LIFF27 Day Summary - 16th November - Blokes vs Zombies; Teachers vs Ghosts; Techies vs Board Games (and Ben vs Buses)

Alright, I’ll get it out of the way now: the food updates don’t get much more exciting today, with lunch courtesy of Nando’s (certainly scrummy, but hardly a niche venue). Dinner, however, was procured from Pitza Cano round the corner from Hyde Park Picture house. A standard takeaway joint in some ways, made noteworthy by selling pizza you can see being made from scratch before being cooked, and which is pleasantly lacking in grease or artificiality. Definitely worth a look if you finish your day in Leeds with a later showing at the Picture House and need something quick and tasty to take home for dinner.

Anyway, enough about my unhealthy eating habits. Another foursome of films today began at midday in the town hall with The Battery. Touted as a new and alternative spin on the zombie genre, the film may end up as a victim of its own publicity: there’s not much here which hasn’t been seen before in terms of zombies. What makes The Battery worthwhile is the buddy dynamic between the two main characters, as well as the fact that writer-director-producer-star Jeremy Gardner made the film on a minuscule $12,000 US. Reminiscent of Shane Carruth’s Primer in tone as well as budget, the film never reaches the mind-blowing heights of Carruth’s sci-fi wonder but is certainly entertaining, well made and worth seeing.

Back then to The Light for the first of a trio of films at Vue, starting with Ghost Graduation. Imagine The Sixth Sense played for laughs and mashed up with scenes from The Breakfast Club all in Spanish, and you’re not far off the feel and content of Ghost Graduation. A perpetually light-hearted comedy with a dark, deadpan streak right down the centre, this had me and many others laughing throughout. It’s also a film I can see someone in Hollywood clamoring to remake in English; it could work, but it could also be destroyed by that delicious black comedy element being toned down to young-teenage-Disney levels of blandness. High School Funeral, anyone? Thought not.

Computer Chess had my previous unimpressive experience of mumblecore to contend with, and in that respect I must consider it a success. I’ve not seen any of director Andrew Bujalski’s previous work, but based on the originality of Computer Chess I’d be inclined to give his other films a go. With stretches which baffled me to the point of not being entirely sure what it was I was actually watching, Bujalski’s film also holds the dubious honour of being the weirdest film I’ve seen in Leeds so far, which when up against the likes of The Future and Cannibal Holocaust is an achievement in itself. Surely one which will divide opinion like Moses and the Red Sea.

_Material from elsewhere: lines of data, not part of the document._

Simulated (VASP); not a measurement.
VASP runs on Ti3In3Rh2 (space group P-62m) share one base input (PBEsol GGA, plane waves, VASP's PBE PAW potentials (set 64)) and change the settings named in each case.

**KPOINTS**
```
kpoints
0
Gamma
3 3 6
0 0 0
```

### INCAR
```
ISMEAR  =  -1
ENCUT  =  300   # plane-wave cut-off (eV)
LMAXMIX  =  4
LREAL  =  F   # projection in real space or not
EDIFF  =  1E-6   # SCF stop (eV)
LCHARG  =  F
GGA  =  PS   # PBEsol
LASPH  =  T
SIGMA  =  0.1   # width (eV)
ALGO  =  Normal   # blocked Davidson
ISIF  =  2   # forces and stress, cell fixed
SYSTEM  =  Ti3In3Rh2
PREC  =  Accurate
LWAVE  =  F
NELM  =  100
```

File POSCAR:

Rounding off the day was Chris Eska’s The Retrieval, which Sam both watched and reviewed earlier this week. Redigesting Sam’s assessment of the film, I find myself largely in agreement: a good film certainly, but also one which never gets close enough to excellence, although you feel at least two of the central trio in the film - Tishuan Scott* and Ashton Sanders - deserve to have their stars rise. I was marginally less impressed with Keston John, although he may have suffered from getting the rough end of the deal in terms of the script. I occasionally felt his dialogue jarred against the Civil War setting, sounding too modern to feel genuine.

Leeds’ buses worked to placate me today after yesterday’s transgression through lateness: the bus into town got me there in time for the start of The Battery, in spite of my running behind schedule this morning following Friday’s late night Cannibal Holocaust screening; and the bus back was conveniently waiting at the stop as I approached this evening. Long may this public transport excellence continue (i.e. don’t ruin it tomorrow, number 56).

*IMDb has, as I write, informed me that Scott also appeared in Computer Chess; such incredible a difference is there between the two strong performances that I failed to recognise it was the same actor.


The 27th Leeds International Film Festival (LIFF) takes place from the 6th-21st November at cinemas around the city, including Hyde Park Picture House and Leeds Town Hall. Tickets and more information are available via the official LIFF website.


By Ben Broadribb. Ben is a regular contributor to Film Intel, having previously written at Some Like It Hot Fuzz. He is normally seen in the wild wearing t-shirts containing obscure film references. He is a geek, often unashamedly so. He's also on and Twitter.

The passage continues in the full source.